[PATCH v2] kvm/selftests: Fix race condition with dirty_log_test

From: Peter Xu <peterx@redhat.com>
To: kvm@vger.kernel.org, linux-kernel@vger.kernel.org
Cc: peterx@redhat.com, Andrew Jones <drjones@redhat.com>,
	Paolo Bonzini <pbonzini@redhat.com>,
	Vitaly Kuznetsov <vkuznets@redhat.com>,
	Sean Christopherson <seanjc@google.com>
Subject: [PATCH v2] kvm/selftests: Fix race condition with dirty_log_test
Date: Tue, 13 Apr 2021 17:36:41 -0400	[thread overview]
Message-ID: <20210413213641.23742-1-peterx@redhat.com> (raw)

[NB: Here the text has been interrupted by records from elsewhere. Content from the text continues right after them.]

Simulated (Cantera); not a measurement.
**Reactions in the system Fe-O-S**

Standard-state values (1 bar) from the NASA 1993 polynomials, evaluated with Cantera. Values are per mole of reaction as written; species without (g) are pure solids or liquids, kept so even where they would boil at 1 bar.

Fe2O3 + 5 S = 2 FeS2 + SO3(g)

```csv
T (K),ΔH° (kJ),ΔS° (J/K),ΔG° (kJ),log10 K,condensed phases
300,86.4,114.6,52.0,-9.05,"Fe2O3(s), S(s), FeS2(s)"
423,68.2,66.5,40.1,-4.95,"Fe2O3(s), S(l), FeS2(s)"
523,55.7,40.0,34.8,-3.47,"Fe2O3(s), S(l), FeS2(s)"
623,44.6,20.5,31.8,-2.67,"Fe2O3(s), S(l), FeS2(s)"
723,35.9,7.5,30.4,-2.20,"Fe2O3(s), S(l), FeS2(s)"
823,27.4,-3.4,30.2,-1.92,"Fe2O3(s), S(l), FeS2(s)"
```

This fixes a bug that can trigger with e.g. "taskset -c 0 ./dirty_log_test" or
when the testing host is very busy.

The issue is when the vcpu thread got the dirty bit set but got preempted by
other threads _before_ the data is written, we won't be able to see the latest
data only until the vcpu threads do VMENTER. IOW, the guest write operation and
dirty bit set cannot guarantee atomicity. The race could look like:

    main thread                            vcpu thread
    ===========                            ===========
    iteration=X
                                           *addr = X
                                           (so latest data is X)
    iteration=X+1
    ...
    iteration=X+N
                                           guest executes "*addr = X+N"
                                             reg=READ_ONCE(iteration)=X+N
                                             host page fault
                                               set dirty bit for page "addr"
                                             (_before_ VMENTER happens...
                                              so *addr is still X!)
                                           vcpu thread got preempted
    get dirty log
    verify data
      detected dirty bit set, data is X
      not X+N nor X+N-1, data too old!

This patch closes this race by allowing the main thread to give the vcpu thread
chance to do a VMENTER to complete that write operation.  It's done by adding a
vcpu loop counter (must be defined as volatile as main thread will do read
loop), then the main thread can guarantee the vcpu got at least another VMENTER
by making sure the guest_vcpu_loops increases by 2.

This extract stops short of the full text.